Yes, he was a disgraceful criminal, among other things.... Then Gore Vidal pointed out that he’s probably the most honest politician that we ever had in the sense that he always told you what the truth was. By saying “I’m not a crook” or “I didn’t know about the cover-up,” he told you the opposite was true. Do you want to know the worst thing he did?

[Nixon’s daughter] Julie was his biggest advocate — loyal to her dad, tried to cheer him up, apparently thought he was wonderful. Went around this country defending him against charges that he knew were true and he let her go and unwittingly lie for him. That’s about the worst thing. [Comedian] Mort Sahl once said: “Nixon is the kind of man who if you’re drowning 30 feet from shore would throw you a 25-foot rope and Kissinger would go on TV and say he met you more than halfway.”

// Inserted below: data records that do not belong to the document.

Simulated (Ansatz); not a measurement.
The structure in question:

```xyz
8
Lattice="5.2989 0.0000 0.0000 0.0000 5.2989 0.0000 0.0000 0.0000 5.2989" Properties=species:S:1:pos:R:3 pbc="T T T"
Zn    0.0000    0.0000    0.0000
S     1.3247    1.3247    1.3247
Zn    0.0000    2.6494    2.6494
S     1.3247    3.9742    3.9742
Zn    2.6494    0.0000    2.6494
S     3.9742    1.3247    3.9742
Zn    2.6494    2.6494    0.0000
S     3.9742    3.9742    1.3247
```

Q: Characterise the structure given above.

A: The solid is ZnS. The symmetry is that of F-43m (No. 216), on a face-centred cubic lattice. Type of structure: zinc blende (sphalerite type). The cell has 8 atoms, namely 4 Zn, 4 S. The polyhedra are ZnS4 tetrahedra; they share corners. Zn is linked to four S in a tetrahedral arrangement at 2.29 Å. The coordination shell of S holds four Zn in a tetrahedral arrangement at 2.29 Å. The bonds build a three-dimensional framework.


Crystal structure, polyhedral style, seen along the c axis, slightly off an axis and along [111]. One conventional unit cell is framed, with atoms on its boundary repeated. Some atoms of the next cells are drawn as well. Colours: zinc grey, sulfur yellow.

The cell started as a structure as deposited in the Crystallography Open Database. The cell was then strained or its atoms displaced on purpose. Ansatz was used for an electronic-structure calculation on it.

“The Dick Cavett Show” on ABC was known for attracting a lot of counterculture guests, people who wouldn’t go on other talk shows. Why do you think that is?

I’m not absolutely sure why. I never gave a damn about rock music, but I had everybody in the rock world on. It wasn’t long before I had at least three dead rock stars on tape while I was still doing the show. Janis Joplin was on five times and Jimi [Hendrix] and Jim Morrison. I was always surprised until I heard it so many times I wasn’t anymore that I was obligatory watching on every campus. I never had any target audience, it was just get whoever we can and do the best show. That sounds kind of Boy Scout-ish.

Late night is not the cash cow it used to be and because of [the number of options] now. “The Dick Cavett Show” when it went off had more viewers than Letterman or Leno ever had. But it wasn’t enough for ABC, so they put on “Wide World of Entertainment,” which proved to be quite a bit narrower than they thought.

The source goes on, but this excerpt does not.